Question

What is the integral of \[\int {\dfrac{{\cos x}}{x}} dx\]?

Answer 1

Hint: To find the integral of \[\dfrac{{\cos x}}{x}\], we will use the Taylor series expansion of \[\cos x\] to expand. Then we will divide by \[x\] to find the expansion of \[\dfrac{{\cos x}}{x}\]. And finally, we will integrate this series term by term to give a power series expansion for the integral of \[\dfrac{{\cos x}}{x}\].
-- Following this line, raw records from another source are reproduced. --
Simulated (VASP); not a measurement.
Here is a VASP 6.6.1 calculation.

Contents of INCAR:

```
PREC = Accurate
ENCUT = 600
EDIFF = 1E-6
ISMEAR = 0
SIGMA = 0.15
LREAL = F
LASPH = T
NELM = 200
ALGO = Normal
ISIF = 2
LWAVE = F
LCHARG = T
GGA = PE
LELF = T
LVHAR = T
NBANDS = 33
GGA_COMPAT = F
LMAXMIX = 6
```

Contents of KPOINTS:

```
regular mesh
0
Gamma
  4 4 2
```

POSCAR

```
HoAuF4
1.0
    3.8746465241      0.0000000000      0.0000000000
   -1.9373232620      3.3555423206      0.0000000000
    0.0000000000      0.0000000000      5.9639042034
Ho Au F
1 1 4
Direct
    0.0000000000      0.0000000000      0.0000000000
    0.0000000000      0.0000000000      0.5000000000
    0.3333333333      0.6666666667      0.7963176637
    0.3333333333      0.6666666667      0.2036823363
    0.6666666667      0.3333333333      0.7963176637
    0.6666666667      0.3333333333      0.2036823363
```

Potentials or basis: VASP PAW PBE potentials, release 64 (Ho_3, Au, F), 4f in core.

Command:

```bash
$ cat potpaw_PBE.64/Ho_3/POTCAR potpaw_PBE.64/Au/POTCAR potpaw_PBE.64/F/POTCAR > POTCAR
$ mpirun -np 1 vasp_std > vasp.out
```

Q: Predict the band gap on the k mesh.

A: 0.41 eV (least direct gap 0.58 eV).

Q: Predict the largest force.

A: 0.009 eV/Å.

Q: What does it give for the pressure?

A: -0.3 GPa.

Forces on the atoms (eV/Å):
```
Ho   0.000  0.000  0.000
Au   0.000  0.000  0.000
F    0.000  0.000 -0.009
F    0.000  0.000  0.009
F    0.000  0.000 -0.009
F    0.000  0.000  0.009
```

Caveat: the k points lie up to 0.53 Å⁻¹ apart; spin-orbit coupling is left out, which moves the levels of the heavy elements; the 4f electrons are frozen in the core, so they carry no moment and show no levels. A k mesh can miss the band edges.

Complete step-by-step answer:
We have to find the integral of \[\dfrac{{\cos x}}{x}\].
We can’t do this integration in terms of elementary functions. We can do it in terms of infinite series using Taylor series expansion of \[\cos x\].
We know that the Taylor series expansion of \[\cos x\] is
\[\cos x = 1 - \dfrac{{{x^2}}}{{2!}} + \dfrac{{{x^4}}}{{4!}} - \dfrac{{{x^6}}}{{6!}} + ...\]
We require the integral of \[\dfrac{{\cos x}}{x}\]. So, we will divide the Taylor series expansion of \[\cos x\] by \[x\].
Dividing Taylor series expansion of \[\cos x\] by \[x\] gives us an infinite series expansion of \[\dfrac{{\cos x}}{x}\]. Therefore, we get the expansion as
\[ \Rightarrow \dfrac{{\cos x}}{x} = \dfrac{1}{x} - \dfrac{x}{{2!}} + \dfrac{{{x^3}}}{{4!}} - \dfrac{{{x^5}}}{{6!}} + ...\]
Now, we will integrate this series term by term which will give a power series expansion for the integral of \[\dfrac{{\cos x}}{x}\]. Therefore, we get
\[ \Rightarrow \int {\dfrac{{\cos x}}{x}} = \int {\dfrac{1}{x}} - \int {\dfrac{x}{{2!}}} + \int {\dfrac{{{x^3}}}{{4!}}} - \int {\dfrac{{{x^5}}}{{6!}}} + ...\]
Integrating right hand side of the above equation using the formula of integration, we get
\[ \Rightarrow \int {\dfrac{{\cos x}}{x}} = \ln x - \dfrac{{{x^2}}}{{2 \times 2!}} + \dfrac{{{x^4}}}{{4 \times 4!}} - \dfrac{{{x^6}}}{{6 \times 6!}} + ... + C\]
Where, \[C\] is the constant of integration.
Therefore, integral of \[\dfrac{{\cos x}}{x}\] is \[\ln x - \dfrac{{{x^2}}}{{2 \times 2!}} + \dfrac{{{x^4}}}{{4 \times 4!}} - \dfrac{{{x^6}}}{{6 \times 6!}} + ... + C\].
So, the correct answer is “\[\ln x - \dfrac{{{x^2}}}{{2 \times 2!}} + \dfrac{{{x^4}}}{{4 \times 4!}} - \dfrac{{{x^6}}}{{6 \times 6!}} + ... + C\]”.

Note: One important point to note here is that this is one of those integrals that can’t be done in terms of elementary functions. We can do it in terms of infinite series and we can use various numerical methods to do the definite integration. Also, this sum approaches zero so that the definite integral is \[\ln x\] up to an integration constant.